Thursday, November 11, 2004

Too many or not enough

The Ontological Challenge "There are several big missing pieces right now in making the semantic web. Certainly the lack of ontologies is a major issue. There are, I guess Deborah would say thousands of ontologies. So there maybe isn't a lack; there may be too many from one perspective. When you start looking at these ontologies, what you find is that some of them are overly specialized; maybe they are focused, for example, on particular niches of interest to DARPA, not particularly of great use to consumers unless you live in New York (with the paranoia that we all experience there)."

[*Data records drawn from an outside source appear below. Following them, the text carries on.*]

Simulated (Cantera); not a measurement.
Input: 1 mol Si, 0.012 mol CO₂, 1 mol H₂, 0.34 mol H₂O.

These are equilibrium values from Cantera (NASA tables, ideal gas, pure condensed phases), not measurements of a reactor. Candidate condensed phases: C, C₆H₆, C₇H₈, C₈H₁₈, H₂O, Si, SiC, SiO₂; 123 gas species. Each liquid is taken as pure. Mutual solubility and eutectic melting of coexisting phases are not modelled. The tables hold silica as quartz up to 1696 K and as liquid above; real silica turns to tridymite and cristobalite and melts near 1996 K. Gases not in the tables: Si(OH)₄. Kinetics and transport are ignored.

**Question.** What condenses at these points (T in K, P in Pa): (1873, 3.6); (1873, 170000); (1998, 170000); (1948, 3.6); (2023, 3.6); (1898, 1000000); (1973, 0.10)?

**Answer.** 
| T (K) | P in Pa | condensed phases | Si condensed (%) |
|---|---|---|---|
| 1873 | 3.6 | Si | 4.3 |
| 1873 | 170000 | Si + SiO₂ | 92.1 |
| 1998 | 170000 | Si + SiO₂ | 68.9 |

"Currently, there is no good human-readable mid-level ontology that's covering common-sense concepts. Cycorp has probably the most impressive ontology. The only problem is it's so big and complex and requires such a high, steep learning curve to actually do anything with it that it's not really targeted at the needs of normal developers and regular end users. The lack of the good, open ontology that covers common-sense concepts is a big problem. That's something we're working on, too. I think that ultimately there ought to be at least something like that that comes out of the W3C or is handed to the W3C at some point to at least provide a basis for describing certain types of entities and relationships that we all have to use in our applications."

"So associating data with ontologies is a problem. Building ontologies, I come from the school of thought of top down. I've never seen a bottom-up ontology that I liked. There aren't many. Having built much of ontologies, I think that the amount of thinking that goes into it is just so intensive that to do it well, I just don't think that, at least without great AI, we'll be able to do it anytime in the next couple of decades."